Review by STARRS Member Brent Ramsey
Taboo deftly exposes the media’s dishonest promotion of the white racism meme with clear writing, humor, and facts. Explodes the myth of police mass murder of Blacks using the Washington Post’s data. Cites DOJ data proving Black violent crime is 2.4X the white rate.
Exposes mass media hiding that 84% of violent crime is Black on white. Proves Blacks are 9X more likely to be murdered by another Black.
A refreshing break from the false picture about racism painted by the media, academia, Hollywood, and big business.
Destroys BLM’s reason for existence showing that 17 unarmed Blacks are killed by on average in any given year, an infinitesimal rate.
75% Black illegitimacy rate, no-fault divorce, outsourcing of blue-color jobs, ineffective inner-city policing, and pay-per-child welfare are explained as causative of Black plight not racism.
This is a must read for truth seekers about today’s hot button issues.
Reviews at Amazon.com:
Wilfred Reilly has done an excellent job of refuting, with hard numbers, many of the lies of the left and right that permeate today’s society. He does so in an easily understood, lighthearted manner that makes reading his book a pleasure.
If you have an interest in learning the truth, this book is an excellent place to begin. Then cut off the entertainment/news/social media and think for yourself. A great book with a lot to think about. Over the past two months, since George Floyd’s murder and BLM protests have been sweeping across the US of A, I have been given a list of podcasts, books, articles, movies and blog posts to consume – almost as required reading. As I’ve delved into these lists, I’ve encountered emotional appeals and stories. Empirical data was light and ambiguous. Reading Taboo, on the other hand, gave a lot of hard data, and conclusions to think about.

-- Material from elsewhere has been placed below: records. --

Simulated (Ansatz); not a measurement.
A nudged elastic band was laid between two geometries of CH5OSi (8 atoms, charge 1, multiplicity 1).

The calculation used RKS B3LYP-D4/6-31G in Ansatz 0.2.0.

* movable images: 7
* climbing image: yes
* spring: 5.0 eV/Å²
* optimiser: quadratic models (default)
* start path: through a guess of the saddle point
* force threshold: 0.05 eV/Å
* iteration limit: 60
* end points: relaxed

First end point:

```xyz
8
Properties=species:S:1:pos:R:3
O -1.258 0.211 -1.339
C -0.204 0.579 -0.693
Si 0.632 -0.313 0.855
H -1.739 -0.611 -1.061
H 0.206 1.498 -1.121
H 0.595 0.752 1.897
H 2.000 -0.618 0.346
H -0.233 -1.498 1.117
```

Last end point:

Reilly cuts right down the middle. He follows the data and is highly critical of both the hard-left and alt-right.
If you are needing facts and data on IQ scores, crime, college demographics – all based on race – this is the book for you.
Reilly paints of spectrum of issues and variables for people to consider – a breath of fresh air when compared to the binary view on skin color many people would want us baited into these days. There are literally hundreds of other variables to consider when it comes to successful living, crime, IQ scores, college admissions and career data. While race is a factor, it is not the prime one. In fact, race(ism) only accounts for maybe 1 or 2 percent in many of these issues. Time and time again, Reilly rips apart alt-right and hard-left narratives about race.
In sum – a great, informative book; one I’ll be referencing for quite some time.